Learning Optimal Transport from Samples

· 4 min read

Optimal transport gives a principled way to match one distribution to another by minimizing movement cost, but high-dimensional settings make classic solvers expensive. This post focuses on that practical gap between elegant theory and scalable learning.

We use one roadmap: Monge and Kantorovich formulations, why direct computation becomes difficult, and how convex neural parameterizations (ICNNs) help learn transport maps from samples.

Throughout the post, source and target locations are denoted by $\alpha$ and $\beta$, while $a$ and $b$ denote their associated distributions. The main reference is Makkuva et al. (ICML 2020).
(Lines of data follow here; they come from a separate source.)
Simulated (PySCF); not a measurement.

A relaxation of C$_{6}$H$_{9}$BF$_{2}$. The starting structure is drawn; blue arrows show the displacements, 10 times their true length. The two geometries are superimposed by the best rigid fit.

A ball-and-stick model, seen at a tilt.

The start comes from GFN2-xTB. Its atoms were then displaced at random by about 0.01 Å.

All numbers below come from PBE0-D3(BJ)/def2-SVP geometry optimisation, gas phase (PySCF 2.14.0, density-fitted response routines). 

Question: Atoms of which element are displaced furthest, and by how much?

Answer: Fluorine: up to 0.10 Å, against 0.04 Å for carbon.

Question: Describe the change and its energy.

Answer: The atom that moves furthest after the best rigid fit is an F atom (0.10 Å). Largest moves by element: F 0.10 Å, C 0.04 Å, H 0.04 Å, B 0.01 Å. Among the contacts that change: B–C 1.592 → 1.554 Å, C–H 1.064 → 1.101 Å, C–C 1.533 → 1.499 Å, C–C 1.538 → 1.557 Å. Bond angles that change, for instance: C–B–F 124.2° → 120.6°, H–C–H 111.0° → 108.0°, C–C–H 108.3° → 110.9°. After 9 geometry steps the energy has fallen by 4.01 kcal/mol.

Historically, OT was motivated by logistics problems such as moving goods across locations at minimum cost.

The figure below illustrates that source-to-target transport intuition before we formalize it.

Conceptual source-to-target transport setup

We’ll first discuss the Monge problem itself and then describe the sampling approach of Makkuva et al. to learn mappings.

Monge Problem

Let’s define resources $x_1,..,x_n$ in $\alpha$ and resources $y_1,..,y_m$ in $\beta$. We assign weight vectors $a$ and $b$ to these resources and define matrix $C$ as a measure of the pairwise distances between points $x_i \in \alpha$ and relative points derived from $T (x_i)$ in $\beta$. The Monge problem seeks to solve the following optimization problem:

$$ \min_{ T} \{ \sum_i C(x_i, T (x_i)) : T_{\sharp} \alpha = \beta \} $$

where the push-forward operator $\sharp$ represents the direction of the transportation plan.

Kantorovich Relaxation

Kantorovich proposed a relaxation of the Monge problem, allowing a source bin to be distributed to multiple locations in the target. Feasible solutions for this problem are defined by $U$ as follows:

$$ U(a,b) = \{T \in \mathrm{R}^{n\times m}_+ : T \mathrm{1}_m = a , T^T \mathrm{1}_n = b\}, $$

This ensures no particle or mass is lost during the transportation plan $T$ for vectors of all 1s and distributions $a$ and $b$. An optimal solution is obtained by solving the following problem for a given ground metric matrix $C \in \mathbb{R}^{n\times m}$: $$ L_c(a,b) = \min_{T \in U(a,b)} \langle C, T \rangle = \sum_{i,j} C_{i,j} T_{i,j}. $$

Linear Programming

With some linear algebra, we can formulate the Kantorovich relaxation as a linear programming problem:

$$ L_c(\alpha, \beta) = \min_{T} C^T T \text{ s.t., } A \underline{T} = \begin{bmatrix} \alpha \\ \beta \end{bmatrix} $$

where the matrix form is:

Linear-program formulation of Kantorovich optimal transport constraints

Algorithmic solutions for this linear program are well-established. In high-dimensional spaces, however, the proposed algorithms become computationally prohibitive. Some research has suggested quantizing space to handle the curse of dimensionality. For instance, a semi-discrete approach was proposed at ICML 2019 by the UIUC group.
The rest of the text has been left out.